Another Shop Hop Quilt, 2008, Part 1
[Editor's Note: I started this post in January, while working on this quilt top. However, due to major recent life events named Finley, I delayed finishing it. The top has been done since before she was born, so although I think I changed all the time references to reflect that they happened in the past, if I missed any and it sounds weird, that's why.]
I was very proud to finish my 2007 Shop Hop quilt, Liddle Lamzy Divey, in time for our guild show in June 2012:
However, spending time with that set of blocks brought painfully to mind the fact that sitting behind them in my studio closet were the block kits from the 2008, 2009, and 2011 Eastern PA Shop Hops. And of course, in November my mom, Ronan, and I completed the 2012 Shop Hop, which meant I brought home yet another set of block kits. So when considering which piecing project I should bring to the guild retreat last December, I loaded up all four years’ worth of kits.
Of course, I had grand ideas of entering some sort of cutting and piecing flow state in which I would power through multiple years’ kits and leave with stacks and stacks of completed blocks. Naturally, reality was far different. I decided to start with the 2008 blocks, which were from the English Rose collection by Jo Morton for Andover Fabrics. Once again, although I am pleased with the result so far, this was not a collection or color palette I would have instinctively been drawn to. The focus print, an extremely large-scale floral featuring huge overblown cabbage roses, is just not my style at all, and the resulting palette, heavy on the hunter greens and burgundies, just strikes me as dull, dark, and dreary. The individual coordinating prints, however, are very attractive and varied, including a couple colorways of an interesting triangular leaf print, some Dimples, a really unusual curvy coral stripe (my favorite fabric in the collection,) and some smaller floral prints. And fortunately, the blocks themselves were designed with a nicely balanced amount of light cream background, and enough of the quilts at the individual shops featured light sashing or borders that kept them from getting ponderous. (Otherwise, I wouldn’t have chosen to invest in the kits.)

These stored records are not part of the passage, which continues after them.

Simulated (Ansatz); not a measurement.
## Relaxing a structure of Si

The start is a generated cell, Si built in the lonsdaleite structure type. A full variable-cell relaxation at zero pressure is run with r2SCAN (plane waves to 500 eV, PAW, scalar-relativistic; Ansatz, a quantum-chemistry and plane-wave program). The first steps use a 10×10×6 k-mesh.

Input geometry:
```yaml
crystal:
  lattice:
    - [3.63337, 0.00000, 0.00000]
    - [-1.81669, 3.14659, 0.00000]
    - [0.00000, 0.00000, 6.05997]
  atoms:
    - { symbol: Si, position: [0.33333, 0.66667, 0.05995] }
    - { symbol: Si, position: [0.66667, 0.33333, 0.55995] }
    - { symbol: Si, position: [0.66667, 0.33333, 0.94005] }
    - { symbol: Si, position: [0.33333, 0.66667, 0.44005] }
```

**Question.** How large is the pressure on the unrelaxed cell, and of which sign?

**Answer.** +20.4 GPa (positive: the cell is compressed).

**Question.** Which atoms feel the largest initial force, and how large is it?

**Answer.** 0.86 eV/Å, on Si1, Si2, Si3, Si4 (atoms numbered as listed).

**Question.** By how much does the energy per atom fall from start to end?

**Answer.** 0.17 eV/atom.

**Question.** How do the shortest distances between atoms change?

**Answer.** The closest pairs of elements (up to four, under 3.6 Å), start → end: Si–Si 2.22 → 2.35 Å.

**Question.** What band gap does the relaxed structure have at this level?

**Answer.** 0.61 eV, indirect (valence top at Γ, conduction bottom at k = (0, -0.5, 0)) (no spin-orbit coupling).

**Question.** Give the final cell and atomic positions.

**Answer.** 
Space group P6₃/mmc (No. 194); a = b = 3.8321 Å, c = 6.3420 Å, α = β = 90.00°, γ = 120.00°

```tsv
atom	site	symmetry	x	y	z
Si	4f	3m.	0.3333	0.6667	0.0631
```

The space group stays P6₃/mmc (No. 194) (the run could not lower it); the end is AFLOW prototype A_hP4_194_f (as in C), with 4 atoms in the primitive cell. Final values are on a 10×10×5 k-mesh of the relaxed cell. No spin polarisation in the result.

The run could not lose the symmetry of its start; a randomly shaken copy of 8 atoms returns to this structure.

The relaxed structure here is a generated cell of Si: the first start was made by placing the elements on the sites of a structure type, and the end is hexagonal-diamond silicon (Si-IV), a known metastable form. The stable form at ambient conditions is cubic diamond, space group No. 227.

Here’s a gallery of the shop quilts (as always, click to enlarge):
I had started cutting the fabrics for the blocks several years ago, shortly after finishing the 2007 blocks, but got bogged down in the planning. The block kits are extremely generous, including fat eighths (9″ x 22″) of each fabric called for in the block, which is why I ended up with all those flying geese for the vertical borders of Liddle Lamzy Divey. However, such largesse doesn’t mean I want to waste fabric unnecessarily, and the block instructions are all written for people who prefer to avoid cutting triangles: all half-square-triangle squares are done via the “easy sandwich method” with the drawn diagonal line, and all flying geese units are done using the “stitch and flip method” with a rectangle, 2 squares, and leftover “bonus triangles.” I have tried these methods and found them to be, in my hands, no more precise (in fact, sometimes less so) than cutting the triangles, especially when I use rulers such as the Easy Angle and the Fons & Porter Flying Geese ruler. Plus, the rulers allow me to cut my triangles from strips with nice, normal, non- +7/8″ measurements, and give me pretrimmed triangle points resulting in fewer dogears.
Contrary to my initial attempt, rather than trying to come up with a Grand Unified Theory of Everything where I came up with a master list of every shape and size that needed to be cut, I pulled out all the instruction sheets and cut the components for each block separately, but from a single pool of fabrics. This may have taken a little longer, but the vast majority of shapes could be cut from 2 1/2″ strips, so it was fairly simple to keep everything organized, and I was left with roughly 4 3/4 total yards of leftover fabric, in fat eighths, after all the blocks were kitted up. More on what I did with that later.
The blocks themselves were significantly less varied in their design than the 2007 blocks. In fact, there were really only three basic variations: whether the corners were a standard four-patch, a four-patch with 2 squares and 2 half-square triangle squares, or a Birds in the Air unit . The closest analogue for the basic block I could find in the Encyclopedia of Pieced Quilt Patterns by Barbara Brackman was BB1661, “Big T.”
All blocks shared the other elements of a central 4″ square of the large floral focus print surrounded along its sides by units consisting of a 2″ x 4″ rectangle sewn to a 2″ x 4″ flying geese unit. However, this apparent simplicity was contradicted by how much variation was introduced by subtle changes in the position of those flying geese, and by varying the value and fabric choices. From a distance, all you see in these Shop Hop quilts are samplers: you have to really study to see just how similar the piecing is. I had mentioned briefly in an earlier post that it would be interesting to do a quilt of “piecing twin” blocks where the piecing was all the same but the blocks looked different from one another due to fabric and value placement. Well, without trying to, I’ve now made that quilt.
There were 16 blocks that year, fifteen shops plus the kit that came with the passport. And despite working on them for pretty much all retreat weekend, I didn’t quite finish them all. (Needless to say, none of the other years’ kits even came out of the bag.) But the blocks were finished within a few days of the retreat’s end, and I decided to keep it simple and just do a straight 4×4 set with light sashing and cornerstones made from the large floral focus print:
This was a particularly tricky set of blocks to lay out, as I wanted to not only distribute the most eye-catching fabrics evenly across the quilt surface, but also keep blocks of overly-similar construction away from each other, and keep the three different colors of Dimples fabrics used in the corners of each block assorted. Ultimately, I made the corner colors my primary guide, and did my best with the other two considerations. As the top hung on my design wall, I had some mild regrets on some of the block placements I chose, but not enough to rip anything out. And the fancy borders I put on will probably be distracting enough to keep me from obsessing much longer on the blocks. More to come!